On Thursday, a federal court blasted Florida’s “Stop W.O.K.E. Act” as “positively dystopian,” preventing enforcement of key provisions of the law in university classrooms. The law presented a blacklist of eight concepts on race and sex and declared that endorsing any of them—just once, as the court points out—should expose a professor to termination and jeopardize tens of millions of dollars in annual funding for their institutions.
The blistering opinion rightly invokes George Orwell at length, and—clocking in at 139 pages—is longer than Animal Farm. Our organization, the Foundation for Individual Rights and Expression (FIRE), challenged the law, as did others, including the ACLU and the NAACP Legal Defense Fund.
Here’s what you need to know about this anti-free speech law and why a judge put a stop to it.
1. The First Amendment protects faculty classroom speech.

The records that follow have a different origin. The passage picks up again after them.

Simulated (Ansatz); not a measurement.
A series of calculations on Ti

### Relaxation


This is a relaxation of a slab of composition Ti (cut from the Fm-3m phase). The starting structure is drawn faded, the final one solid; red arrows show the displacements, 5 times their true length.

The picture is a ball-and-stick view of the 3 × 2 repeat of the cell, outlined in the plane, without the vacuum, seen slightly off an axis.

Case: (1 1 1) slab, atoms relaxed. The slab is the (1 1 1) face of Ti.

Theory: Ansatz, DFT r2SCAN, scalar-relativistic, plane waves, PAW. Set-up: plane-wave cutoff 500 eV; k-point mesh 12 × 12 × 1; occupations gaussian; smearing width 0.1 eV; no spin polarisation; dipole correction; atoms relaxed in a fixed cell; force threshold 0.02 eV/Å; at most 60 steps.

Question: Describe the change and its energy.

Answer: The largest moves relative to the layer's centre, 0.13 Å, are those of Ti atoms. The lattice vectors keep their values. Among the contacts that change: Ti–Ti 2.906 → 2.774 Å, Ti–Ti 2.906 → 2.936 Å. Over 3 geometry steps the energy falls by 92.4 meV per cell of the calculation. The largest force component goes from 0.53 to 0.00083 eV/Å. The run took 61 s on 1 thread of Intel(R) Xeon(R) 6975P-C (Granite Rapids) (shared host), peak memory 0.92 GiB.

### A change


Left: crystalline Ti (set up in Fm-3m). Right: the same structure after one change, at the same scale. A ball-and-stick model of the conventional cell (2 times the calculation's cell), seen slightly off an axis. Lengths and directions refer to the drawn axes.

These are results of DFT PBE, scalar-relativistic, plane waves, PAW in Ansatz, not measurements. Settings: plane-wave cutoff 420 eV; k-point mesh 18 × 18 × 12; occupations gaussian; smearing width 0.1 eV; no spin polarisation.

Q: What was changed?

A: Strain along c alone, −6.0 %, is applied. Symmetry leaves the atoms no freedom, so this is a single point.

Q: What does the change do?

We know that public universities are state actors bound by the First Amendment, and that when faculty speak as citizens on important issues, their speech is protected.
But what about when they’re speaking in class?
Professors are not hired to toe the party line. They’re hired to speak from their expertise, which may include views—or even views feigned to play devil’s advocate—that students, administrators, donors, and lawmakers may not like. As the Supreme Court explained, college students learn from the “robust exchange of ideas” flowing from “a multitude of tongues, [rather] than through any kind of authoritative selection.” People can’t disagree with each other if the government tells them what the truth is.
“If ‘censorship is freedom!’ sounds Orwellian, you’re not wrong.”
That’s exactly what Florida argued it can do. During the hearing, the court asked whether Florida could, if the Democrats took charge, “prohibit the instruction of American exceptionalism” on the theory that “it alienates people of color and minorities because it suggests…that America doesn’t have a darker side that needs to be qualified.” Florida’s answer? Yes, because “the government…is the one who decides.”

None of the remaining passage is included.